The Fourth Sunday of Lent [B]
II Chr 36:14-16,19-23 + Eph 2:4-10 + Jn 3:14-21
March 11, 2018
But whoever lives the truth comes to the light….
Light is one of the most obvious “facts” of the natural universe. Without the sun our planet couldn’t support life. During periods of the year with little sunlight, rates of depression go up. At the current time of year we “spring forward” and begin enjoying an extra hour of light each evening. Isn’t that one of the best things about summer, when we still have light outdoors after 9:00 p.m.? It’s not just the warmth of summer that we enjoy, but also the light. Light allows us to engage in outdoor activity. Light allows us to be active rather than dormant.
St. John the Evangelist in today’s Gospel passage comments at length upon something similar, but in a different sphere of life. In fact, today’s Gospel passage begins with only one sentence spoken by Jesus, while the remainder is the evangelist’s commentary. St. John describes moral activity in terms of light or its avoidance: “everyone who does wicked things hates the light and does not come toward the light”. These words describe every Christian who is a sinner. During the Season of Lent, we need to be brutally honest about how often and in how many ways these words apply to us.

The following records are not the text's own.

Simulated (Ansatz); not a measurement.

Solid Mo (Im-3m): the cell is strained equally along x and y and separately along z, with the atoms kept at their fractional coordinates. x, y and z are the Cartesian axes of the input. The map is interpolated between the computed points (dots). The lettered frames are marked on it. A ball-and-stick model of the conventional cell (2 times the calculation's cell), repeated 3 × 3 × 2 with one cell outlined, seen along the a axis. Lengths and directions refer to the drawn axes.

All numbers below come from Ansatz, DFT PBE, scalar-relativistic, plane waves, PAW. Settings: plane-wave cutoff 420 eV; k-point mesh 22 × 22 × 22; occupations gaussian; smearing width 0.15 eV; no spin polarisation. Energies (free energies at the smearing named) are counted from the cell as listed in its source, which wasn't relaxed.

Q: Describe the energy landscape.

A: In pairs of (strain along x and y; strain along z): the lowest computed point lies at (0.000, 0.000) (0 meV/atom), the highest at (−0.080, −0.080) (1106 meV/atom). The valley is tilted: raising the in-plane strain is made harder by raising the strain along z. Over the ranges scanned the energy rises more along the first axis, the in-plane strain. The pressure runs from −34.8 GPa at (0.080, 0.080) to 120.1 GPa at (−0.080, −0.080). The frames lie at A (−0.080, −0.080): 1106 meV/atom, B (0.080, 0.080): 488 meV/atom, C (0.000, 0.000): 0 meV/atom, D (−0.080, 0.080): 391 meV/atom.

In the moral life, light symbolizes truth. In common English, when we say that someone fears his actions “coming to light”, we mean that someone fears the truth of his actions becoming known. Along this line, St. John explains that the sinner “does not come toward the light” so that his actions will not become known.
Yet we need to be mindful here of a distinction. Jesus distinguishes between “the light” and one’s “works” (that is, one’s actions or choices). We might be tempted to blur this distinction by remembering Jesus’ words during His Sermon on the Mount: “You are the light of the world. … Nor do men light a lamp and put it under a bushel, but on a stand, and it gives light to all in the house. Let your light so shine before men, that they may see your good works and give glory to your Father who is in Heaven” [Mt 5:14:16].
Here Jesus is speaking about good works: works done in accord with the will of God the Father, who is “the Father of lights” [James 1:17]. St. John the Evangelist speaks in this vein in the last sentence of today’s Gospel passage, when He notes that “whoever lives the truth comes to the light, so that his works may be clearly seen as done in God.” These words give us hope for the goal of becoming saintly persons. Yet to reach that goal, we have to confront the contrary reality: those works of ours that do not reflect the will of “the Father of lights”. A thorough Examination of Conscience can help us do so. More importantly, we need to reflect on our moral failings in a broader light: that of the spiritual life as a whole.
How does what St. John has to say about morality shed light on the whole of the spiritual life? Consider that, to the Romans, Jesus’ crucifixion was punishment for threatening their rule. To the Jews, Jesus’ crucifixion was ironic justice for a man who claimed to be their Messiah. But the Beloved Disciple saw infinitely more. He saw light in the darkness of Calvary. Jesus’ crucifixion was a two-fold icon. Just as Jesus is truly human and truly divine, so for St. John, Jesus’ crucifixion is the icon of God’s love for him, and the icon of St. John’s own vocation as a beloved disciple.
The icon of the crucifixion reveals the measure of God’s love for man, and in this, reveals God’s measure for man’s love for God. The two are one in Jesus’ sacrifice on Calvary. He calls us to enter that sacrifice at Holy Mass, so that we might make daily sacrifices through the strength of Jesus’ Eucharistic Sacrifice.